We’ve all been there. That moment when you finally gather the courage to text someone. Maybe it’s someone you know really well but you have something, er, touchy to say to them (which, let’s face it, you probably should say to them in person, but come on, you’re not going to). Maybe it’s someone you just met and want to hang out with but you’re afraid of rejection. Maybe it’s the person you only see for quick make-out sessions every few weeks and you know this text will imply that another meeting is, um, desired. We definitely live in a text-centric society, and, regardless of the person, when you’re sending a text that puts you out there or lets down your guard, it’s scary.
For me, I first spend at least 15 minutes drafting a carefully worded, spell-checked and grammar-checked (because yes, I actually care about my grammar when I text, whatever) message that does not seem too desperate/awkward/sensitive and will be sure to provoke a response. Then I stare at the unsent message, fighting myself about whether to hit “send.” If it’s a particularly ballsy text, I might delete it and re-type it a few times. I might not even send it at all. But all of this preparation is nothing compared to the moments that will follow once I have finally sent those precious words out into the abyss: the moments during which time slows down and I wait for a response.
You know what I’m talking about. Whether you’re waiting for a response to a simple “Hey what’s the math assignment for tomorrow?” or the more complicated “Are you up? Do you want to hang out?”, time always moves more slowly while you wait for the recipient to text you back. Here is the list of things that I should spend these agonizing minutes doing:
1. Reading a chapter of that book I started three and a half weeks ago and always stuff in my purse to take places but never actually read.
2. Re-reading the previous chapters of said book because I forgot what happened entirely.
3. Cleaning all of the hair off of my bathroom floor.
4. Sorting through all the junk emails from The Gap and Amazon.com in my email inbox.
5. Coming across a Gap coupon in one of those emails that I might possibly use sometime in the near future and then not deleting any of my emails because what if I end up needing them?
6. Drooling over all of the clothes from The Gap that I can’t afford, like that $85 dollar sweater I’m pretty sure I saw a replica of at GoodWill last week.
7. Making a playlist of songs I like to sing along to when I’m in the car by myself so that I don’t have to constantly select songs on my iPod while I’m driving.
…and so on. Here is the list of things that I actually do while waiting for a response:
1. Stare at my phone.
2. Check message inbox to make sure that I didn’t “miss” the text message arriving even though I’ve been staring at my phone the entire time.

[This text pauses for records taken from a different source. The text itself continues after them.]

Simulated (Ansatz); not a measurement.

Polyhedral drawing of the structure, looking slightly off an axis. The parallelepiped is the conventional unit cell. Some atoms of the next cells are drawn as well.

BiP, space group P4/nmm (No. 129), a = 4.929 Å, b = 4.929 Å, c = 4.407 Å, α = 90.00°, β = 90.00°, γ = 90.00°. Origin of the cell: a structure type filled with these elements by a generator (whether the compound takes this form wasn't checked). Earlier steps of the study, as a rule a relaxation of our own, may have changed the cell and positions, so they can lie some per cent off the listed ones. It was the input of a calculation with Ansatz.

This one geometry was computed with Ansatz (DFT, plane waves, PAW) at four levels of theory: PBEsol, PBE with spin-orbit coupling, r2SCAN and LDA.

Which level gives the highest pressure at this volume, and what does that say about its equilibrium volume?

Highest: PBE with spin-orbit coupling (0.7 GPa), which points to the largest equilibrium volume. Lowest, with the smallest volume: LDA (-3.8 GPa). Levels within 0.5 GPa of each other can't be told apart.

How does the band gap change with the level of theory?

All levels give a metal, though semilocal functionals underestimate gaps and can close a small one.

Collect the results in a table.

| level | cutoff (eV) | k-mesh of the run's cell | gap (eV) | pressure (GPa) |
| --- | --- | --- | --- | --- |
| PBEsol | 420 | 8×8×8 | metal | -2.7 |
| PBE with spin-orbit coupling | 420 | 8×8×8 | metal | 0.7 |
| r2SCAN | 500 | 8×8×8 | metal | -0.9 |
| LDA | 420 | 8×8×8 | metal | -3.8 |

Being the naturally anxious person that I am, this is something that I go through any time I send a text message that is outside of the realm of an inside joke text, an “I’ll meet you there” text, or a general “What’s up?” text. I hope I’m not alone in my neurotic texting behaviors, but again, because I am such an anxious weirdo, I assume that I am the only one who goes through this type of pain.
Then, a few ridiculously painful minutes (or hours, if the person I texted is a total dick) later, I receive a response. Depending on the message I receive, the episode of anxious texting may be over. Or, if a response from me is warranted, I may have to send another text, upon which the cycle begins all over again…
And if you just plain don’t text me back, well…that’s a story for another day.